Provenance

Search results can drift: URLs change, snippets age, and the source an agent saw may not match what a human opens later. Caesar returns source identity and capture metadata so a citation can point at content that can be verified later.

A glass orb holding layered documents, punched-card textures, botanical shadows, and orbiting provenance paths.

cURL

curl -s https://alpha.api.trycaesar.com/v1/search \
  -H "Authorization: Bearer $CAESAR_API_KEY" \
  -H "Content-Type: application/json" \
  -d '{
    "query": "linux kernel amd gpu suspend",
    "max_results": 1,
    "response": { "verbosity": "full" }
  }'

The result, trimmed and annotated:

{
  "search_id": "a7e2b9c1-3d4f-4a5b-8c6d-9e0f1a2b3c4d",  // ID for /v1/feedback
  "ranking": {
    "ranker_version": "reranked_v1",
    "score_scope": "response_local"                      // scores never compare across responses
  },
  "results": [
    {
      "rank": 1,                                          // response-local — never store as a fact
      "doc_id": "0c944fa8-4c8f-4f48-9b08-0fb2fd3438ec",   // document identity
      "canonical_url": "https://example.com/amdgpu-suspend-regression",
      "source_url": "https://example.com/amdgpu-suspend-regression?utm_source=feed",
      "title": "amdgpu: suspend regression report",
      "score": { "value": 0.87 },                         // response-local — never store as a fact
      "metadata": {
        "first_seen_at": "2026-06-12T09:58:00Z",
        "last_seen_at": "2026-06-12T09:58:00Z",
        "last_crawled_at": "2026-06-12T09:58:00Z",
        "extracted_at": "2026-06-12T09:58:00Z",
        "content_digest": "sha256:3f6e…",                 // verify content identity across reads
        "published_at": "2026-06-01T00:00:00Z"
      },
      "provenance": {                                     // only at response.verbosity "full"
        "capture_id": "c3d4e5f6-a7b8-4c9d-8e0f-1a2b3c4d5e6f",
        "capture_time": "2026-06-12T09:58:00Z"
      },
      "passages": [
        {
          "passage_id": "d4e5f6a7-b8c9-4d0e-9f1a-2b3c4d5e6f70",
          "doc_id": "0c944fa8-4c8f-4f48-9b08-0fb2fd3438ec",
          "ordinal": 1,
          "text": "Suspend works on 6.9 but resume fails…"
        }
      ]
    }
  ]
}

The identifiers

All identifiers are plain UUIDs. The content identifiers — doc_id, capture_id, and passage_id — are derived deterministically, so the same input produces the same ID. search_id and request_id are minted fresh for every response.
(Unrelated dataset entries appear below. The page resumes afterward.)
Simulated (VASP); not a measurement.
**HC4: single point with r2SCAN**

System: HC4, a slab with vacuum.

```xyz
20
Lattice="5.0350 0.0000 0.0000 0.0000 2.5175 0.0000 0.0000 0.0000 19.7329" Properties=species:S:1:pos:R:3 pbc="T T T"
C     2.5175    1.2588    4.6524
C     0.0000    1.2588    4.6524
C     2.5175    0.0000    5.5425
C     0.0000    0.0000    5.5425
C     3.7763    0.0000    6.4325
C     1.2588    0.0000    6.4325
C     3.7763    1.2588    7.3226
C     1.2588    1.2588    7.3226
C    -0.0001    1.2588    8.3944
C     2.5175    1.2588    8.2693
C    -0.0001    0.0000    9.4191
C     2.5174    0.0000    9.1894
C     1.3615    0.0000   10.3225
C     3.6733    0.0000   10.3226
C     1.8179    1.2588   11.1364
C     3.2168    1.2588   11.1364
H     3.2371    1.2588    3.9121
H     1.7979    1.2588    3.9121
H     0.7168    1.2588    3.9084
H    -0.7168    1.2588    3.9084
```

Identifier	Identifies	Derivation and stability
`doc_id`	The canonical document	Derived from `canonical_url`. The same document keeps the same `doc_id` across searches and recrawls.
`capture_id`	One specific capture of the document	Derived from the capture source, a UTC day bucket, and the retrieval request. A re-fetch on a new day is a new capture with a new `capture_id`.
`passage_id`	One passage in the latest capture	Derived from `doc_id`, `capture_id`, ordinal, and a hash of the passage text. It changes when the content changes or a newer capture replaces the old one — a latest-capture identifier, not an eternal one.
`search_id`	One `/v1/search` response	The ID `/v1/feedback` uses to attribute an event to a ranked result set.
`request_id`	One HTTP request	For debugging and support; appears on every response, including errors.

Identity vs. response-local

Identity persists across reads; ranking is response-local. Treat them differently:

Safe to store and cite: doc_id, canonical_url, capture_id, capture_time, passage_id (valid until the content changes), content_digest, and search_id (for feedback).
Never store as facts: rank and score.value. The ranking.score_scope field is always "response_local" — scores compare results within one response only, never across responses or ranker versions. score is present only when the second-stage reranker scored the result; when reranking is unavailable and results fall back to first-stage order, it is absent.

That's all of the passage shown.